Facilitation Tip: Prompt students to identify their criteria (e.g., the plant must grow toward light) and constraints (e.g., the box must fit in a small space or the plant must go through a narrow path). “What are the criteria for your design? What constraints did you have to consider while building your maze?”
After students begin their explorations, encourage them to make detailed observations. Ask questions like, “What do you notice about the way your plant grows through the maze? Is it growing straight or bending?” This will help them recognize the concept of phototropism in action.
As students collect data on plant growth, ask them to compare their findings. “What happened in the Easy vs. Hard box? How did the plant grow differently?” This helps students use their observations to make connections to the scientific concepts and think critically about how their design influenced plant behavior.
Have students share their findings with one another. Encourage them to discuss why their plants reacted the way they did in different boxes. “What did your group learn about plant behavior in the maze? Did you find anything surprising?” This fosters peer learning and helps deepen understanding through shared experiences.
Bring in real-world examples of phototropism in nature, such as how plants grow toward the sun. Discuss how this process helps plants survive in different habitats. “Can you think of any places where plants might have to grow toward light in nature? How is that similar to what we did with our mazes?”
Throughout the exploration stage, use and reinforce terms like “design,” “prototype,” “criteria,” and “constraints.” As students work on their mazes, guide them to think like engineers: “How does your design meet the criteria? What changes can you make to improve it?”

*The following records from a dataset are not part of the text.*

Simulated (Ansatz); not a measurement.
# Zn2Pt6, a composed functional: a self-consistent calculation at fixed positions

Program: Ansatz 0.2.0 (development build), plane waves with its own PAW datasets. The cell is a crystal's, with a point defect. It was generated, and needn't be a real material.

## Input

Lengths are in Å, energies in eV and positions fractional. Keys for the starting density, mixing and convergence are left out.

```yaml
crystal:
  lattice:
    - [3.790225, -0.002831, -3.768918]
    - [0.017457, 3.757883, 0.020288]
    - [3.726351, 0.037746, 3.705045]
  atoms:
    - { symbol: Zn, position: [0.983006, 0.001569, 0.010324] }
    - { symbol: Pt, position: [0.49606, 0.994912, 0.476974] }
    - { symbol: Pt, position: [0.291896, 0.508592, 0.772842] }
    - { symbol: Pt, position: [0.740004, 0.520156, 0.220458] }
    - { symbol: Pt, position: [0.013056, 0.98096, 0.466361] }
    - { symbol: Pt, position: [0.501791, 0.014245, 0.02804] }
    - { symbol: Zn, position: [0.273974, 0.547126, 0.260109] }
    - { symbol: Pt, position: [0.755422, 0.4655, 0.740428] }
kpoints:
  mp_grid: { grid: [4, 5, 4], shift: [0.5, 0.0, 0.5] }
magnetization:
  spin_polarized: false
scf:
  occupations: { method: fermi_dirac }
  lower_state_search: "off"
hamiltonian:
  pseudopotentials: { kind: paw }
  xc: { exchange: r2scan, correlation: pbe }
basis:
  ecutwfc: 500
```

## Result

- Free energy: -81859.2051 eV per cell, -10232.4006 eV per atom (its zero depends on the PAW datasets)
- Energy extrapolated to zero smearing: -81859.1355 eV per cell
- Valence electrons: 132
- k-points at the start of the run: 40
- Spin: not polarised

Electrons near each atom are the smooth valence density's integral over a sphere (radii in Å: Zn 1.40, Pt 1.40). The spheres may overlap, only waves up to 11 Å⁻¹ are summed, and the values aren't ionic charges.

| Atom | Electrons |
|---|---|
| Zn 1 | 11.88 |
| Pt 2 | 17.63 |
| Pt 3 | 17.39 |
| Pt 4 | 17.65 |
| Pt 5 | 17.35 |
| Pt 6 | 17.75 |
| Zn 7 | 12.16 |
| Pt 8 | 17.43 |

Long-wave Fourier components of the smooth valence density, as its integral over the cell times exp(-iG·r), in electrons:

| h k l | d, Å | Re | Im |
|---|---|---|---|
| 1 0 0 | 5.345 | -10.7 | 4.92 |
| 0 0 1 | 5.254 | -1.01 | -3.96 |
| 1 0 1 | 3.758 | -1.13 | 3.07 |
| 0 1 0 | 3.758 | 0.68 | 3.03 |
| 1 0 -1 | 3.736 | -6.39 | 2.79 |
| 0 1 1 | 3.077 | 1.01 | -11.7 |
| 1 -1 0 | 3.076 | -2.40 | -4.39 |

Students apply their new understanding in a design challenge, scenario, or open-ended task that extends thinking and activity to push intellectual boundary. The task is slightly more complex than what they’ve done before, inviting students into new conceptual territory. In line with Vygotsky’s notion of learning leading development, the task is meant to stretch their abilities with temporary supports (such as diagrams, sentence stems, or team roles). As students grow more confident, these supports are withdrawn. Collaboration continues to play a key role, with peers helping one another solidify and extend understanding.
Tinkercad Challenge: Design 3 Plant Growth Boxes
Objective:
Design three enclosed boxes that each create a different level of challenge for a pea plant to grow through toward light.
Directions:
Change the size and shape of each box. Think about how the dimensions might affect plant growth (e.g., taller vs. wider, narrow paths vs. open spaces).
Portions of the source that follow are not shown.